Charity watchdog puts Clinton Foundation on 'watch list'
Charity Navaigator functions as a guide to the reliability of nonprofit organizations, to inform donors. Isabel Vincent of the New York Post reports on the questions being raised by it over the Clinton Foundation.
Charity Navigator, which rates nonprofits, recently refused to rate the Clinton Foundation because its “atypical business model . . . doesn’t meet our criteria.”
Charity Navigator put the foundation on its “watch list,” which warns potential donors about investing in problematic charities. The 23 charities on the list include the Rev. Al Sharpton’s troubled National Action Network, which is cited for failing to pay payroll taxes for several years.

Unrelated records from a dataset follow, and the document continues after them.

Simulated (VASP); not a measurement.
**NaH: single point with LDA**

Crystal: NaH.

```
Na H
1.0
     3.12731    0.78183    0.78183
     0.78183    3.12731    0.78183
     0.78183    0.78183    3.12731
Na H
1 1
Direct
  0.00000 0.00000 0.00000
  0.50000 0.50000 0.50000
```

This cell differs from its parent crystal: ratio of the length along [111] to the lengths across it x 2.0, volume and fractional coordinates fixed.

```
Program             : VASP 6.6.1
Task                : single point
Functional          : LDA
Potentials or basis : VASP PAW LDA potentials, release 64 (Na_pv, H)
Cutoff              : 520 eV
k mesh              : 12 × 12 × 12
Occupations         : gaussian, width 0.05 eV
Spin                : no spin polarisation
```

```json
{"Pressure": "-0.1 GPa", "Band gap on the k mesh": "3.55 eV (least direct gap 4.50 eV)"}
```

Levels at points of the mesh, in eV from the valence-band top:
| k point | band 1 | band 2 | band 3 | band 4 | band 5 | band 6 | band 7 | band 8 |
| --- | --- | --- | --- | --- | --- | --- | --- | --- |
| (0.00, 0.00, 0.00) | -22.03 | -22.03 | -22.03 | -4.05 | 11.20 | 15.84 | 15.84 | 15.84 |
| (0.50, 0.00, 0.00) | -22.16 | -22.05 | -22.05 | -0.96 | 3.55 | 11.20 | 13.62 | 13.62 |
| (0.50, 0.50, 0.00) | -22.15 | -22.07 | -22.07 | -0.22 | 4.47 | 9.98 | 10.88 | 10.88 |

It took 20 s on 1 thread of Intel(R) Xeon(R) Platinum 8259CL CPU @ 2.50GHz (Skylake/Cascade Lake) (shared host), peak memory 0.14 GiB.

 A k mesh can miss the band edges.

It is not the only watchdog alarmed at the Foundation’s practices:
“It seems like the Clinton Foundation operates as a slush fund for the Clintons,” said Bill Allison, a senior fellow at the Sunlight Foundation, a government watchdog group once run by leading progressive Democrat and Fordham Law professor Zephyr Teachout.
Another danger sign:
In July 2013, Eric Braverman, a friend of Chelsea Clinton from when they both worked at McKinsey & Co., took over as CEO of the Clinton Foundation. He took home nearly $275,000 in salary, benefits and a housing allowance from the nonprofit for just five months’ work in 2013, tax filings show. Less than a year later, his salary increased to $395,000, according to a report in Politico.
Braverman abruptly left the foundation earlier this year, after a falling-out with the old Clinton guard over reforms he wanted to impose at the charity, Politico reported. Last month, Donna Shalala, a former secretary of health and human services under President Clinton, was hired to replace Braverman.
Mr. Braverman ought to prepare himself for subpoenas.